HP quarter beats analyst estimates, but Integrity solutions' profit, sales slide again
November 27, 2013
HP has managed to eke out a penny more than business analysts estimated for its 2013 fourth quarter earnings. These days such a "beat," as the analysts call it, is essential to avoiding a selloff after a report like yesterday's. But the positive news did not extend to the business group which builds and engineers the Unix Integrity servers -- a significant share of the migrated HP 3000 installed base.
More than once during the one-hour report to financial analysts, HP CEO Meg Whitman and her CFO Cathie Lesjak talked about Unix like it's a market whose growth days have been eclipsed by steady erosion of sales and profits. "We have more opportunity to improve our profitability," Whitman said about a quarter where the overall GAAP earnings were 83 cents a share. That's $1.82 billion of profit on sales of $29.1 billion in sales. Revenues declined 1 percent against last year's Q4.
But R&D, so essential to improving the value of using HP-created environments like HP-UX, has seen its days of growth come to halt, and then decline at the Business Critical Systems unit. Lesjak said the company's year-over-year decline in R&D was a result of "rationalization in Business Critical Systems." In particular, the company's Unix products and business can't justify R&D of prior quarters and fiscal years.

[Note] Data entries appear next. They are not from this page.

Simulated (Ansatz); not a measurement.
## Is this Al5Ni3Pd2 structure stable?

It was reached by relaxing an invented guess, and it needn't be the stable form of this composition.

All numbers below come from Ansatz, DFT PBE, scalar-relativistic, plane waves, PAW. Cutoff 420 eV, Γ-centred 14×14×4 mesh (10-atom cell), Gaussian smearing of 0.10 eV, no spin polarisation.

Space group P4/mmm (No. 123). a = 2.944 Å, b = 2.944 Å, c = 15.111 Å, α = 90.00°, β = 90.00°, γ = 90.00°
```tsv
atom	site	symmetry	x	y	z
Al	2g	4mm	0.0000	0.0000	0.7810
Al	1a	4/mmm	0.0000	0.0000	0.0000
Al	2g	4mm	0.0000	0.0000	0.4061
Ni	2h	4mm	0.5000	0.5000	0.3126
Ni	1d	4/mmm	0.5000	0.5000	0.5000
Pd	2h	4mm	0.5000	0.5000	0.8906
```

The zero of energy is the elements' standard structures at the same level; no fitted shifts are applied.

As you look at the year-over-year declines in R&D, that was really driven by two primary things. One is the rationalization of R&D, specifically in the Enterprise Group's Business Critical Systems -- so we really align the R&D investment in that space with the long-term business realities of the Unix market. We did get some of what we call R&D value-added tax subsidy credits that came through. Those basically offset some of the R&D expense.
Business Critical Systems revenue declined 17 percent in the quarter to $334 million, due to "a declining Unix market." On the current run rate, BCS represents 1 percent of HP sales. And BCS sales have been dropping between 15 and 30 percent for every quarter for more than six quarters. HP posted an increase in its enterprise systems business overall, mostly on increased sales of the Linux and Windows systems in its Industry Standard Servers unit.
HP said it expects "continued traction in converged storage, networking, and converged infrastructure," for its enterprise business. But somehow, as the entire Unix market shrinks, HP said it's maintaining market share in that space. R&D at BCS will not be part of HP's planned growth for research and development in 2014, though.